Cone of Cold does not freeze water
You already gave the reason yourself:
The spell description doesn't refer to any environmental effects.
And since spells only do what they say, then we know that by RAW, Cone of Cold does not freeze water. Any other behaviour of the spell is entirely up to the DM.
Contrast this with Fireball, which does mention environmental effects (emphasis mine):
The fire spreads around corners. It ignites flammable objects in the area that aren't being worn or carried.
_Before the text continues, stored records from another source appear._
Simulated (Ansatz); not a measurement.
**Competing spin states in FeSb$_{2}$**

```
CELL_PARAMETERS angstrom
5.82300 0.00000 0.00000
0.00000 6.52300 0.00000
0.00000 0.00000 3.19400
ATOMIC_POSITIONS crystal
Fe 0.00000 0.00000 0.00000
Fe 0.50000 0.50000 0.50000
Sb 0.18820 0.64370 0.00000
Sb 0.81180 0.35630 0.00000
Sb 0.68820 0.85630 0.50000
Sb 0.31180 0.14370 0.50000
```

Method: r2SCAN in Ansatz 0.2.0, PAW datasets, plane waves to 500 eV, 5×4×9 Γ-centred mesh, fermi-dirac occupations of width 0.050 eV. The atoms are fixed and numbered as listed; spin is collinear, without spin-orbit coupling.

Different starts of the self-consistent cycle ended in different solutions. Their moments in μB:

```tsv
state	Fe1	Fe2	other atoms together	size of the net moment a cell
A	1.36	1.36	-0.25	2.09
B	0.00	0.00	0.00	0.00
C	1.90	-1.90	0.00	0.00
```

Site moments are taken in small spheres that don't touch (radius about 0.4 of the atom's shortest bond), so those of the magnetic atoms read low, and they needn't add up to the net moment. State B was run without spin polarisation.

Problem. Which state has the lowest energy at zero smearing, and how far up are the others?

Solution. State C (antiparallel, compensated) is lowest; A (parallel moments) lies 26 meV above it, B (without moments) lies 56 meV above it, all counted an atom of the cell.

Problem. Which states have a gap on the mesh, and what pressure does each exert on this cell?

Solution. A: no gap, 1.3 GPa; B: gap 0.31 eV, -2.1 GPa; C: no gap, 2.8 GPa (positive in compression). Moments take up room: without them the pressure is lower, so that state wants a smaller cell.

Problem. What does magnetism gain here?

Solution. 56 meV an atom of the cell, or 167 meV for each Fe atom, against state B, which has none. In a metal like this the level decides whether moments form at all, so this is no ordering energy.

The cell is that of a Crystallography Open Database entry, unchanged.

A spell that does freeze water is Freezing Sphere (thanks to @RyanThompson), which says:
If the globe strikes a body of water of a liquid that is principally water (not including water-based creatures), it freezes the liquid to a depth of 6 inches over an area of 30 feet square. [...]
Cone of Cold does not have similar wording and does not freeze water within the range.
Several people, including Pierre Cathe's answer have mentioned that the spell description does contain one environmental effect description:
A blast of cold air erupts from your hands.
The argument is that this could be used to justify a homebrew ruling where Cone of Cold does freeze water. Personally I would not rule this way and here are some of the points I think need to be considered:
- 'Blast' and 'cold' are not game terms. We have no context for their meaning or severity. A blast of cold air to one person could be a "a cool breeze" to another as these terms, without definition, are entirely subjective.
- Allowing this spell to freeze water gives it one of the benefits of the higher level spell Freezing Sphere.
- If it freezes water then it poses issues with underwater combat, line of effect through water and potential difficult terrain.
Overall I think it isn't a good house-rule. Under 'rule of cool' (pun intended) I may allow it once but certainly wouldn't rule this way consistently.